Jeremiah Stanback, left, signs a form withdrawing his candidacy for D.C. mayor in the Democratic primary after a mediation session Wednesday. D.C. Board of Elections registrar of voters Karen Brooks is at right. (Paul Schwartzman/The Washington Post)

With no credible opponent challenging Mayor Muriel E. Bowser (D) for reelection, the campaign’s most scintillating drama may be whether a man who says he sleeps on sidewalks, buses and in homeless shelters can qualify for the ballot.

Jeremiah Stanback, 32, believed that he had earned a spot on the city’s political stage when he submitted 2,040 nominating signatures to the D.C. Board of Elections — 40 more than what is required of mayoral candidates for the city’s Democratic and Republican primaries in June.

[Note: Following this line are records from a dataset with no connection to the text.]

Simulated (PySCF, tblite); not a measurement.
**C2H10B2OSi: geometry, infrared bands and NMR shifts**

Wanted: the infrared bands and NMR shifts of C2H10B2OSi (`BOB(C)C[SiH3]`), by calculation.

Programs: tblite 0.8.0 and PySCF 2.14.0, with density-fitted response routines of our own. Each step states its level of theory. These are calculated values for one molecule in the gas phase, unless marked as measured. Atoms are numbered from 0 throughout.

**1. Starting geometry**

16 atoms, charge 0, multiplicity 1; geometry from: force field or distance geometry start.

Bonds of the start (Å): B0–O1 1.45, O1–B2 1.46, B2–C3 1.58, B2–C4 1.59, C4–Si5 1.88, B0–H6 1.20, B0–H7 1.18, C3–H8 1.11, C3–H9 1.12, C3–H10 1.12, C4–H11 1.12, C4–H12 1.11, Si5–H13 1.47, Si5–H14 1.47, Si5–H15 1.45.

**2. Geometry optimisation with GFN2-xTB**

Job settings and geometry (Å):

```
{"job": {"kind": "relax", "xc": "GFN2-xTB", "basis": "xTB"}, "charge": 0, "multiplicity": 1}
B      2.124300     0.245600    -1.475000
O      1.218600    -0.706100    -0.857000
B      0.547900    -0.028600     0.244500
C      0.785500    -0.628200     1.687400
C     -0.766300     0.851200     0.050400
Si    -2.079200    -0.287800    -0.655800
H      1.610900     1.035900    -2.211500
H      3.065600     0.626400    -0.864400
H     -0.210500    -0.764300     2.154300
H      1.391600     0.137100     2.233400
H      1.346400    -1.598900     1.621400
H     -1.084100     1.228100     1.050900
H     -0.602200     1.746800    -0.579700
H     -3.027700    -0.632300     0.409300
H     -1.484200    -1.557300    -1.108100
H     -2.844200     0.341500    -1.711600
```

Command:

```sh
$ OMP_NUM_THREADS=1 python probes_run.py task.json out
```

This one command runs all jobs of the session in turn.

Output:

But two other candidates — themselves little-known — challenged the validity of Stanback’s signatures, forcing him to show up before a mediator Wednesday and fight for a spot on the ballot.

“They’re trying to crucify me!” said Stanback, wearing a button-down shirt, overcoat and Redskins cap as he sat in a reception area before a hearing at the board’s headquarters. At his feet was a duffel bag containing clothing and other personal items that he lugs with him across the city.

“These people want to make me fail,” he said. “I came with all these aspirations, but I’m homeless and they don’t want that.”

Stanback, who calls himself “The Homeless Candidate,” says he wants to expand affordable housing in the District, which has one of the highest rates of homelessness of any U.S. city. When Bowser ran four years ago, she pledged to address homelessness as one of her signature issues.


Mayoral candidate Jeremiah D. Stanback, who is homeless, talks to Sgt. Timothy Evans, left, of the Metropolitan Police Department as he worked to collect signatures to get his name on the ballot in southeast D.C. on March 8. (Matt McClain/The Washington Post)

As he waited for his hearing, Kelly Turner, a voter-services assistant, looked over at Stanback from her nearby desk and encouraged him to eat the egg sandwich that lay unopened in silver foil on his lap.

“You’re not supposed to have any food in here, but I want you to eat,” Turner told Stanback before reassuring him that his quest to qualify for the ballot was not without merit.

“You did really well,” she said.

In recent months, Stanback has become a familiar face at the election board’s Southeast office, as well as streets and at Metro stops across the city, as he has gathered signatures to run in the Democratic primary in June.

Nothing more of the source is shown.